I have witnessed both the boom and bust of Hawaii’s real estate market over my 25 years of providing mortgage financing. The issues are always the same, and yet this time, there are a couple of new wrinkles.

Hawaii’s real estate market is no different right now when compared to the mainland. There’s a frenzy taking place right now to take advantage of low mortgage rates which has triggered the masses to try and buy property. The report on sales of existing homes for May (reported in the news section below) clearly demonstrated that if not for the lack of available properties, sales would be even higher. This has caused home values to explode as they follow the rule of supply and demand.

Here are some of the negative side effects of this rapidly rising market:

Sellers are seeing multiple offers arrive – often before the property ever holds an open house. And most of these offers are coming in above the asking price. Many are also all-cash offers.

Why is this a negative side effect?

Because it is unhealthy, unsustainable, and doesn’t conform to how our industries (real estate and finance) work. Both real estate and finance work on a historical basis to deal with current values. In real estate, offers are usually based on what comparable sales have shown. Agents guide you with your offer based on prior sales of like properties. In finance, everything evolves around the appraisal. Appraisers take the same approach when determining the value of the subject property. The problem arises in the basis for the comps. The data used to determine the appraisal is based on historical data (properties that sold recently). Even if that data is just a couple of months old, in a quickly rising market, that could lead to a large differential.

Why not take the rising market conditions into consideration?

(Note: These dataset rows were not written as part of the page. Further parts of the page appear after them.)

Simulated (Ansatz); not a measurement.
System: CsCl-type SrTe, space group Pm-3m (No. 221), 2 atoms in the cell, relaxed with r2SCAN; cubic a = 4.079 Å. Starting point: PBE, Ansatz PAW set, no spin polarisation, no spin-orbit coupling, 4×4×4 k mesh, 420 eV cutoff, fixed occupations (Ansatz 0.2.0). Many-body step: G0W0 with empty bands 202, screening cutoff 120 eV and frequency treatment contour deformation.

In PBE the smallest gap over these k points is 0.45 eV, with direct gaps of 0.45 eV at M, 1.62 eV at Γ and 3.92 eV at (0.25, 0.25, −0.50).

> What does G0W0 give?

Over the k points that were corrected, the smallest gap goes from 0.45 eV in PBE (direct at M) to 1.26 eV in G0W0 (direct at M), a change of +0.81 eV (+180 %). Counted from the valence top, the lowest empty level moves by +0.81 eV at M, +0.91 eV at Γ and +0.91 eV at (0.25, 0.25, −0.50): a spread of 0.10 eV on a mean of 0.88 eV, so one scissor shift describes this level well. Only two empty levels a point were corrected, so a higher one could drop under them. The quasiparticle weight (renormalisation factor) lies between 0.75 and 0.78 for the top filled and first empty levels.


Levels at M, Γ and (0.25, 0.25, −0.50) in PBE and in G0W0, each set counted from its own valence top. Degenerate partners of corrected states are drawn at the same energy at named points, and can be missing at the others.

While is true that the real value of something is ultimately what someone is willing to pay for it, in the world of finance, banks don’t lend on speculation. Taking into account what something will be worth, is speculating. Lenders will gladly allow you to buy property for any amount you wish to offer, but they will only finance their portion based on what other like properties have recently sold for. After all, they have every right to set the rules when it comes to lending their money.

One change I have witnessed during this boom period I have not seen before is flat out greed by some sellers. They accept an offer and almost immediately regret not holding out for another higher offer. It becomes really apparent when we in lending are trying to meet contractual deadlines. As I have written recently, the mortgage lending system is overloaded with transactions. We don’t have the physical capacity to generate more loan volume. Appraisers can only inspect so many properties and write reports a day. Escrow and title people are doing their best to generate title documents and all the other items needed for a loan. And there’s only so many people working within each mortgage lending operation to handle the daily flow of transactions. We are truly seeing lending at its capacity. This is causing delays meeting those contractual deadlines. Normally if a few days were needed meet these deadlines, extensions were easy to obtain. Now, many sellers are using these issues as ways to get out of a contract. They either feel they can get more or have someone waiting as a backup. I recently had a transaction cancel because were going to be 4 days late in closing. The seller expressly stated they would not extend “a single day”. They had a backup in hand. I feel terrible for the buyer. They lost out for no fault of their own. In fact, no one did anything wrong. The delay was simply due to everything taking longer than expected.

For us in the industry, we need to better educate both buyers and sellers as to the challenges faced with a rapidly rising market. We as a community also need to remember to practice a little aloha.